After Charlus's departure, the narrator finds himself tired and thirsty, but aerial bombardment has caused the hotels and shops in this district to close. Then he spots among the abandoned houses a place "were life seemed, on the contrary, to have triumphed over fear and bankruptcy and where activity and wealth continued to flourish." He sees an officer "hurriedly leaving it" who reminds him of Saint-Loup, which brings to mind that Saint-Loup "had been unjustly implicated in a case of espionage because his name had been found on some letters captured on a German officer." And he wonders if "this hotel was being used as a meeting-place for spies." He enters to find some soldiers and working-class men chatting in a room, and overhears some initially fairly innocuous conversation followed by "an exchange which made shudder," in which some men who seem to work in the hotel talk about the boss going out to fetch some chains, and one says, "I was beating him all last night till my hands were covered in blood." He concludes, "If they had turned away peaceable citizens, it was not because the hotel was a nest of spies."

Curiosity prevails, and the narrator orders a room and has a glass of cassis sent up to it. Then he goes exploring, hears "stifled moans," a plea for mercy and "the sound of a whip, probably one with nails to give it extra sharpness, for it was followed by cries of pain." There is a side-window to the room that has been left uncurtained, and through it the narrator sees
chained to a bed like Prometheus to his rock, receiving the blows which Maurice was delivering with a whip which was indeed studded with nails, ... already running with blood, and covered in bruises which proved that the flogging was not happening for the first time, there, right in front of me, I saw M. de Charlus.

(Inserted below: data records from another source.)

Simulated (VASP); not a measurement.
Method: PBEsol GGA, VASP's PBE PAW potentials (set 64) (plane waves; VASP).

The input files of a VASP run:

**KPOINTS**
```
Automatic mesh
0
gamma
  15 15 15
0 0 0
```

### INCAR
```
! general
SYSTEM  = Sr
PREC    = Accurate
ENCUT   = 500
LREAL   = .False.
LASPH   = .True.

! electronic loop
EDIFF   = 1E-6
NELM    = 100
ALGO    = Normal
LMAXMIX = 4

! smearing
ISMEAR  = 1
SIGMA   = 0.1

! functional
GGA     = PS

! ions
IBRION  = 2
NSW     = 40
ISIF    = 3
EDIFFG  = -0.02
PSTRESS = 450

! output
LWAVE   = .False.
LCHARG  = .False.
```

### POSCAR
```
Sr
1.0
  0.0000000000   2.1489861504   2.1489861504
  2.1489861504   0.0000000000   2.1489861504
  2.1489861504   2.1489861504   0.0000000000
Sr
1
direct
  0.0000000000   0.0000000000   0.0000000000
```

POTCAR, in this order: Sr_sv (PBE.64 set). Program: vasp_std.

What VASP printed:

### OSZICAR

This is not the only revelation: the "boss" of the place is Jupien. And both of the floggers that the narrator glimpses look like Morel, which causes the narrator to speculate that "there had never been anything but a relation of friendship between Morel and [Charlus], and that M. de Charlus persuaded young men who bore some resemblance to Morel to come to Jupien's so that he could have the illusion, with them, of taking his pleasure with Morel himself."